Redundancies a turn-off for Ten
Thursday, 18 October 2012
The Media, Entertainment & Arts Alliance and the Community and Public Sector Union, working together as the Commercial Television Guild, believe the redundancies announced today by Ten Network Holdings are a savage blow that cuts to the heart of journalism in Australia’s communities. It’s believed that up to 116 jobs will be lost across the country as the company moves to centralise more of its news content and production in Sydney at the expense of producing local news.
Christopher Warren, federal secretary of the Media Alliance, says: “Today’s announcement is a dreadful blow to television journalism in Australia and demonstrates the continued shakeout in the media industry struggling to engage audiences and maintain advertising support. What is particularly disappointing is that the Ten Network did not consult us and more importantly its own staff and this is a direct breach of it’s the enterprise bargaining agreement it negotiated with its staff last year.”
Warren says the loss of local news will hit viewers hard. “Communities lose out when they lose their own local news. People want to know what’s happening in their community. If they are getting a story cobbled together somewhere else that pretends to be local, then they are not getting the full picture and they will simply switch off. In the end, the loss of local journalism hurts everyone.”

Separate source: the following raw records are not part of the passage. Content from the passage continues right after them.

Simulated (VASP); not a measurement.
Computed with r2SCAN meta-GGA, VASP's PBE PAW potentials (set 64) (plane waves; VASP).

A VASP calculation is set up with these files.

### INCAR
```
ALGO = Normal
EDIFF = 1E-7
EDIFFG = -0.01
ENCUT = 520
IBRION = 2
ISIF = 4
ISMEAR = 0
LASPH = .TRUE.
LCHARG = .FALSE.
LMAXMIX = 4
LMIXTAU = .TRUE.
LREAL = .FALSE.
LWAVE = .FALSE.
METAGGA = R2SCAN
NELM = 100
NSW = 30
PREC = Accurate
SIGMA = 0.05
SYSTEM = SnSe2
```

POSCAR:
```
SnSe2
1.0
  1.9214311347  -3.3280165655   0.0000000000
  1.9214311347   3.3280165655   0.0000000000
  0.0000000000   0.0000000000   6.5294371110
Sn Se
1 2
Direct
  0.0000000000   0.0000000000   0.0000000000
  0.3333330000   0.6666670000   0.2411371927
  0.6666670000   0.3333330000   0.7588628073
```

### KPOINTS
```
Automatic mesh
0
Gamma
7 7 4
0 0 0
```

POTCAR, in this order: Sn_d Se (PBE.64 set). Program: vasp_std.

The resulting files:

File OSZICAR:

The Guild believes about 40 jobs will go from Sydney, 23 from Brisbane, 22 from Melbourne, 18 from Perth and 13 from Adelaide – a total of 116 positions. The jobs include journalists and producers as well as operations staff.
The Community and Public Sector Union, which represents camera operators, editors and other technical staff, has condemned the move by the Ten Network and said it would do everything within its powers to ensure that its member’s rights and entitlements are respected. CPSU national president Michael Tull said: “I find it hard to believe that Ten management did not see this coming. We’ve all be watching the ratings and the company’s financial performance and yet the first we have heard about these cuts was when they dropped this bombshell on our members who are obviously distraught at the news.”
“There has been no consultation to date and all we have from Ten management is a guarantee of a meeting next week. We are angry that Ten has failed to meet its obligations.”
The CPSU warned that if the bulk of the cuts fall in Adelaide, Perth and Brisbane they could do irreparable harm to regional diversity.